Web lists-archives.com

Re: Cannot access git-scm.com with Tor

On Tue, 7 May 2019 03:33:22 -0400
Jeff King <peff@xxxxxxxx> wrote:

> The "security settings" toggle for the site on Cloudflare is already set
> to "low", and there are no other restrictions. Is it actually blocking?
> Or is it asking for a CAPTCHA?

Sorry, it is indeed asking for a CAPTCHA. Google reCAPTCHA does not do
a great job at accomodating Tor users; it effectively blocks us with an
endless barrage of puzzles unless we log in to a Google account.

> I can drop it to "essentially off". I don't think the site is very high
> risk.  The site is _basically_[1] serving up static content (which isn't
> to say there couldn't be some attack against the rails infrastructure,
> but it's not like people are logging in, or that there's any non-public
> data on the site).

> Using Cloudflare or some other caching layer is a necessity. We serve
> about 50-60GB of traffic daily, over 98% of which is cached.

That's fine to use it as a CDN/cache; setting the site protection to
"essentially off" should indeed help. For whatever reason, Cloudflare
still isn't smart enough to allow greylisted IP addresses during times
of low/no abuse -- either that or a lot of people use CF with the
misconception that it's for anti-spam on blogs and forums, so it's
easier to just block Tor. CF representatives have been involved in
public discussions elsewhere, claiming they are working to improve the
experience for Tor Browser users, but these discussions have been going
on for years now, so I wouldn't hold my breath. That's why I have to
make webmasters aware of this, because not everyone realises how
inaccessible the web becomes for people who use Tor. Personally I use
it although I'm in a relatively free country, but there are others who
use it to escape censorship. And when services like Cloudflare
inadvertently act as censors, it defeats the purpose of Tor for this
group of people.

> The load
> was quite high when the caching was all done at the Rails layer (though
> I wouldn't rule out that there are ways to configure Rails to make this
> more optimal; none of the people active in maintaining the site is
> particularly knowledgeable there).

Yeah, if caching *is* handled directly on git-scm's side, I would
recommend something more suited for caching such as Varnish or
memcached (depending on the type of caching you're doing). Personally I
use memcached on a Tor hidden service I host and it seems to cut down
on server pressure from bot requests. This is why I even suggest to
webmasters to reconsider their use of CF; I'm not naïve and I do have
some experience with handling webserver abuse. But again, I won't argue
if the site genuinely benefits from using CF as a CDN.

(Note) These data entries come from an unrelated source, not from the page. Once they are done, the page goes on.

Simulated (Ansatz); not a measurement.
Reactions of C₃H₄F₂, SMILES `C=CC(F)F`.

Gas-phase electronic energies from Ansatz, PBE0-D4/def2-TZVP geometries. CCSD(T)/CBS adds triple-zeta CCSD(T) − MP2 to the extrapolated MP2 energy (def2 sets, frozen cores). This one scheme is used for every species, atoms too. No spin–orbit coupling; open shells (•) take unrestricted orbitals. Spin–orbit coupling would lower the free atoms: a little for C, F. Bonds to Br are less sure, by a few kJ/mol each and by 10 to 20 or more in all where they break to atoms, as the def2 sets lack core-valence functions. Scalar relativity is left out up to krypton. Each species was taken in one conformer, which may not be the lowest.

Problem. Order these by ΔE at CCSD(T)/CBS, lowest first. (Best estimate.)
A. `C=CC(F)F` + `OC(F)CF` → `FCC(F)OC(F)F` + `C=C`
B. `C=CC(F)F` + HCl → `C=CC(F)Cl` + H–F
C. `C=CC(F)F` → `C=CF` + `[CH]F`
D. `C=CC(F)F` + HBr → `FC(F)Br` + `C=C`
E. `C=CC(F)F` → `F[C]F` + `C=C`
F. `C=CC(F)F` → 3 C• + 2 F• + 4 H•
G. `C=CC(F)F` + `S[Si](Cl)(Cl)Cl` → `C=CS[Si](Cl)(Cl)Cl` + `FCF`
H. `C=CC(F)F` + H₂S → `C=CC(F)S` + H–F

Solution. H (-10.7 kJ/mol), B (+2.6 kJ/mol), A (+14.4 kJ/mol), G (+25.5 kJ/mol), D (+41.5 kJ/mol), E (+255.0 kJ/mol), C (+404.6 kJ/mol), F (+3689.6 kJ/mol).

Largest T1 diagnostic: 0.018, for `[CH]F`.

> [1] It actually could be a static site entirely; there was some push in
>     that direction a while ago, but there's a lot of tedious work that
>     never got finished. Of course, we'd still need a caching layer.

It is indeed a lot of effort to change a site's inner workings. I'm
glad that this possibility is at least considered and I hope it's an
accomplishable goal in the future. It'd be nice to see the web revert
to its more static, sustainable days.

wowaname <https://wowana.me/pgp>